We had a one-month line-up of Wishbone Ash. And yes, if you want to point a finger and say ‘wilderness years’, this is where they start. For the next seventeen months we had, at least on paper, several versions of the band with Andy Pyle (formerly of Blodwyn Pig) stepping in on bass and both Jamie Crompton and Phil Palmer, separately, coming in and out on second guitar. It was a bit of a revolving-door thing. But we were still filling the diary. We had a three-month tour of America in 1986—our first sustained visit for some time.
That US tour, by bus, was pretty intense. People think bus touring is glamorous; it’s not. We arrived in New York and met everyone else we’d be touring with. The bus itself had been used by heavy metal bands and was most certainly not some pampered cocoon—the bunks were designed like coffins, the lights were like braziers, the decor was dungeon chic. It was horrendous! The bus driver was a Vietnam vet, and I’m sure he was a psychopath. One night we were cruising along the freeway, driving through the night after a show, as was the usual custom, the miles being so many that it was the only way one could fulfil the bookings. We were all partying in a lounge at the back of the bus, which was flying along at 70mph, and then the bus driver walked in. We all thought, What the hell? Who’s driving the bus?! It turned out that Steve Upton was now driving the bus. They’d done some kind of manoeuvre where one guy slides off the pedals and the seat and the other guy slides on. Steve, at that point, had never driven a bus in his life before.
That was a wake-up call. I’m thinking, I’ve got three young kids and a wife at home, I’m stoned at the back of a bus, partying at 70mph and the bus driver’s just walked in—a stoned Steve Upton is now the bus driver of this $150,000 vehicle, and this is total madness. I think it was around about this time that Randy Rhoads had died in a crazy event involving a light aircraft he was in, with the pilot dive-bombing the band’s tour bus. It was time to grow up. Rock’n’roll was getting way out of control.

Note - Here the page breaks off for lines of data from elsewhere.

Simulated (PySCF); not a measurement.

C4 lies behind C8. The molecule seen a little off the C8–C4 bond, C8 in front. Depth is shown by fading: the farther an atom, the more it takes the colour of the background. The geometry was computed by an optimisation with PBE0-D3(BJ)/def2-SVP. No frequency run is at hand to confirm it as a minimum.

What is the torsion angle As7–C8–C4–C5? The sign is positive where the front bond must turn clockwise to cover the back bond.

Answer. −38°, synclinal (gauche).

The psychopath idea really took hold later on the tour. I remember sitting in a café with this same bus driver, talking about music and what he’d been doing with his life, and he casually mentioned how he’d torched his neighbour’s house because of some drug deal that had gone wrong. And this was the man to whom we were entrusting our well-being every night. There’d be no hotels on that tour, but there’d be a party every night on the bus, and there were some really dodgy characters mixing with us there—drug dealers, Hell’s Angels, skanky women. This really was the armpit of rock’n’roll, the arse end of it. In my mid-thirties, with a wife and three young children at home, I was in danger of becoming a dead rock’n’roll cliché. It was time to change, get real, face up to my responsibilities, and not run off to join the circus.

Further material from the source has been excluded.